Reputation: 1078
I have a MYISAM MySQL DB table with many millions of rows inside which I've been asked to work with, but I need to make the queries faster first.
There was no indexing before at all! I added a new index on the 'type' column which has helped but I wanted to know if there were any other columns that might be best indexed too?
Here is my CREATE TABLE:
CREATE TABLE `clicks` (
`id` int(11) NOT NULL AUTO_INCREMENT,
`companyid` int(11) DEFAULT '0',
`type` varchar(32) NOT NULL DEFAULT '',
`contextid` int(11) NOT NULL DEFAULT '0',
`period` varchar(16) NOT NULL DEFAULT '',
`timestamp` int(11) NOT NULL DEFAULT '0',
`location` varchar(32) NOT NULL DEFAULT '',
`ip` varchar(32) DEFAULT NULL,
`useragent` varchar(64) DEFAULT NULL,
PRIMARY KEY (`id`),
KEY `companyid` (`companyid`,`type`,`period`),
KEY `type` (`type`)
) ENGINE=MyISAM DEFAULT CHARSET=latin1;
A typical SELECT statement would commonly filter by the companyid
, type
and contextid
columns.
For example:
SELECT period, count(period) as count FROM clicks WHERE contextid in (123) AND timestamp > 123123123 GROUP BY period ORDER BY timestamp ASC
or
SELECT period, count(period) as count FROM clicks WHERE contextid in (123) AND type IN('direct') AND timestamp > 123123123 GROUP BY period ORDER BY timestamp ASC
The last part of my questions would be this: when I added the index on type
it took about 1 hour - if I am adding or removing multiple indexes, can you do it in one query or do you have to do them 1 by 1 and wait for each to finish?
Thanks for your thoughts.
Upvotes: 1
Views: 1724
Reputation: 53830
You can add multiple indexes in a single query. This will save some time overall, but the table will be inaccessible while you wait for the entire query to complete:
ALTER TABLE table1 ADD INDEX `Index1`('col1'),
ADD INDEX `Index2`('col2')
Regarding indexes, it's a complex subject. However, adding indexes on single columns with high-cardinality that are included in your WHERE clause is a good place to start. MySQL will try to pick the best index for the query and use that.

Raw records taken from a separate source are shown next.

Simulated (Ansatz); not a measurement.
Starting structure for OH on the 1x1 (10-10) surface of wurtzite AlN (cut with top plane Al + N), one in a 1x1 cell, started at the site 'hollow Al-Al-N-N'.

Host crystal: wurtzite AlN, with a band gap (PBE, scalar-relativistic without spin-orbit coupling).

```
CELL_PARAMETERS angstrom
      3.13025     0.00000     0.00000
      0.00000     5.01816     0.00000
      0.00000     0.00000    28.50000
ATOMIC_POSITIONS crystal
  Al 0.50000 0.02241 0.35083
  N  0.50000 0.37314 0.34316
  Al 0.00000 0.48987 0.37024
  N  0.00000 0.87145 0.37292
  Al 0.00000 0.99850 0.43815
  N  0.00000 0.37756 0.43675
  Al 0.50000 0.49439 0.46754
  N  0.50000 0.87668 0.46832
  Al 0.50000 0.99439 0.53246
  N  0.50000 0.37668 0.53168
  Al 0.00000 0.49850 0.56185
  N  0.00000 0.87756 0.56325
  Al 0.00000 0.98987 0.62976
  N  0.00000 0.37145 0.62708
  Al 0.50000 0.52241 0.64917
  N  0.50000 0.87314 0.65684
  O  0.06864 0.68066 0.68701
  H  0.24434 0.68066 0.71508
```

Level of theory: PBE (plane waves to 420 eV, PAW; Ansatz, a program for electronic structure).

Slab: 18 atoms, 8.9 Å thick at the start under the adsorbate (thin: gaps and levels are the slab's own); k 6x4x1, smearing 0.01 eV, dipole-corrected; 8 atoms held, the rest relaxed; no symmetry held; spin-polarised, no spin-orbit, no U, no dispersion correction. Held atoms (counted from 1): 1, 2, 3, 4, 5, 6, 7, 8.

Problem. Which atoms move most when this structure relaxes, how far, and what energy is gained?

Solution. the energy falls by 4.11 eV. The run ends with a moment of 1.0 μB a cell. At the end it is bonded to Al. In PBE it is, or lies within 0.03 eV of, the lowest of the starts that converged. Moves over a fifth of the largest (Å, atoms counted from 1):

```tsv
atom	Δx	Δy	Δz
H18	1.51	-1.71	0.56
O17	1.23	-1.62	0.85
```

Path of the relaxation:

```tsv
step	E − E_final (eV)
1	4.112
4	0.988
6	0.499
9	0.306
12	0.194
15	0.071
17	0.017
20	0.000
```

To further tweak performance, you should consider multi-column indexes, which I see you've implemented with your 'companyid' index.
To be able to utilize an index all the way through to a GROUP BY or ORDER BY clause relies on a lot of conditions, that you might want to read up on.
To best utilize indexes, your database server must have enough RAM to store the indexes entirely in memory and the server must be configured properly to actually utilize the memory.
Upvotes: 0
Reputation: 7871
In my opinion timestamp
and period
can be indexed as they are being used in the WHERE
clause.
Also instead of using contextid in (123)
use contextid = 123
and instead of type IN('direct')
use type = 'direct'
Upvotes: 0
Reputation: 7268
Which indexes to add really depends on your queries. Anything that you're sorting (GROUP BY) or selecting (WHERE) on is a good candidate for an index.
You may also want to have a look at how Mysql uses indexes.
As regards the time taken to add indexes, where you're sure you want to add multiple indexes, you could do mysqldump, manually edit the table structure in the .sql file, and then reimport. This can take a while, but at least you can do all the changes at once. However, this doesn't really fit with the idea of testing as you go... so use this approach with care. (I've done it when modifying a number of tables with the same structure, and wanting to add some indexes to all of them.)
Also, I'm not a 100% sure, but I think that when you add an index, Mysql creates a copy of the table with the index, and then deletes the original table - so make sure there's enough space on your server / partition for the current size of the table & some margin.
Upvotes: 1
Reputation: 6450
Indexing is really powerful, but isn't as much of a black art as you might think. Learn about MySQL's EXPLAIN PLAN capabilities, this will help you systematically find where improvements can be made:
http://dev.mysql.com/doc/refman/5.5/en/execution-plan-information.html
Upvotes: 3
Reputation: 51445
Here's one of your queries, broken on multiple lines so it's easier to read.
SELECT period, count(period) as count
FROM clicks
WHERE contextid in (123)
AND timestamp > 123123123
GROUP BY period
ORDER BY timestamp ASC
I'm not even sure this is a valid query. I thought your GROUP BY and ORDER BY had to match up in SQL. I think that you would have to order on count
, as the GROUP BY would order on period
.
The important part of the query for optimization is the WHERE clause. In this case, an index on contextid
and timestamp
would speed up the query.
Obviously, you can't index every WHERE clause. You index the most common WHERE clauses.
I'd add indexes to existing tables one at a time. Yes, it's slow. But you should only have to add the indexes once.
Upvotes: 0